Eighteen-year-old T.K (The Kid) works as a getaway driver for a New York crime ring in 1978, esco thieves robbing liquor stores, racing over the city and the circuit tracks. His good friend and roommate, Ray, a professional mechanic and a gambler, works as a mechanic in Hunts Point, where T.K has a room. T.K describes himself as "a country boy looking to make good", and he is new in New York, but quickly settles down after a few weeks. The story starts after another heist, where T.K escapes the police, and is relaxing when Ray arrives; he considers going deeper into the criminal world, instead of "always robbing nickel and dime stores."
Ray, having plans on going deeper in the crime world, introduces him to Slink, an owner of the club in Harlem and a local drug dealer, whom he does low-level work for. He proves himself for Slink with his driving techniques and shooting abilities. His work for Slink eventually pays of very well, and soon, he moves out of Ray's garage, getting his own luxurious flat in the Upper East Side of New York thanks to Slink's jobs.

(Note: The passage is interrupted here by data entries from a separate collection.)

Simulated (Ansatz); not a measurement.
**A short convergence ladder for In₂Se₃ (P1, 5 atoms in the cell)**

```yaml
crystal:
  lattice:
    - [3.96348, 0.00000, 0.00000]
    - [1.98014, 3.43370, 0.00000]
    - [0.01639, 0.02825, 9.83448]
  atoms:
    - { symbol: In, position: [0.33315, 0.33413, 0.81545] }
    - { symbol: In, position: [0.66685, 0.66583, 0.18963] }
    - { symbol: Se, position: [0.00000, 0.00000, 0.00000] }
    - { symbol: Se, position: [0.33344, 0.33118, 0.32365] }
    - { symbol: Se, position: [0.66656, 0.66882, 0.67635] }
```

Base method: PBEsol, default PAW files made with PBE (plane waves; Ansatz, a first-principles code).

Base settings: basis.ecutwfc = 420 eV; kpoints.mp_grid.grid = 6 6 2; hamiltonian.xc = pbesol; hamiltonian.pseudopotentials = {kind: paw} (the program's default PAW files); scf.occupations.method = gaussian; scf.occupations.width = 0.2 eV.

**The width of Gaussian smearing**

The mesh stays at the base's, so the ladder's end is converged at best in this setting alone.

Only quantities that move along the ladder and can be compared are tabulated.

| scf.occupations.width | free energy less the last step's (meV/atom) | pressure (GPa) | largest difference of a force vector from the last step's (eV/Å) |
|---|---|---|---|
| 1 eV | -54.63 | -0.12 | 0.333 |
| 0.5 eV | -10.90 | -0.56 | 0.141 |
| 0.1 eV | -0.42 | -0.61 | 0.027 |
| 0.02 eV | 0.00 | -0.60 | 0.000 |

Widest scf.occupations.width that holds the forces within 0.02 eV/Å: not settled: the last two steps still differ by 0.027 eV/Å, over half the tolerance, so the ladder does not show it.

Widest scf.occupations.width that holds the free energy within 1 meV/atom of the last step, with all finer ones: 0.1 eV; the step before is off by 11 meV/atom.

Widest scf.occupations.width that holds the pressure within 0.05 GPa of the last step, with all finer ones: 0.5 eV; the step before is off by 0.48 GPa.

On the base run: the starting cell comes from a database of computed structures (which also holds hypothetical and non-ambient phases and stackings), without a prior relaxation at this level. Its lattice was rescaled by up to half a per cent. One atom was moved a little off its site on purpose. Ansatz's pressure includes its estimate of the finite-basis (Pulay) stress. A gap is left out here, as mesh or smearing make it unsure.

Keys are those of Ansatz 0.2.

He is soon then introduced to two other prominent gangsters, The Mexican and Bishop. The Mexican usually sets up races for him to prove his way as a driver, while Bishop hatches a plan to break an associate, Candy, out of Riker's Island prison, and gets jobs for T.K so he can get access to the prison like stealing a prison van and scaring a security guard so he would let him in the prison. Afterwards, T.K successfully breaks out Candy.
The gangsters form a collective team, composed of T.K, Slink, Bishop, The Mexican and Candy, led by a corrupt undercover detective, Corrigan. Corrigan's organization wishes to start distributing cocaine in New York City, but a prominent Colombian drug lord, Rafael Martinez, already has a foothold, making it almost impossible to distribute, so Corrigan plans to have Martinez kidnapped. Candy proves himself with his planning skills and orders T.K to plant some bombs around the city, some on the bridges and one of the jeeps of Martinez's henchmen.
After setting up everything for the kidnapping, Candy lays out a large, detailed plan; T.K first drives to a bridge where Martinez's convoy is supposed to follow, and blows it up to derail the convoy. Afterwards, he blows up one of their jeeps to weaken the convoy, and directs them to the vantage point by blowing up one of the passageways, and then waits in the alleyway to ambush the convoy. Afterwards, he takes the limo to the local garage where Corrigan waits, where they tie up Martinez and leave him there locked up.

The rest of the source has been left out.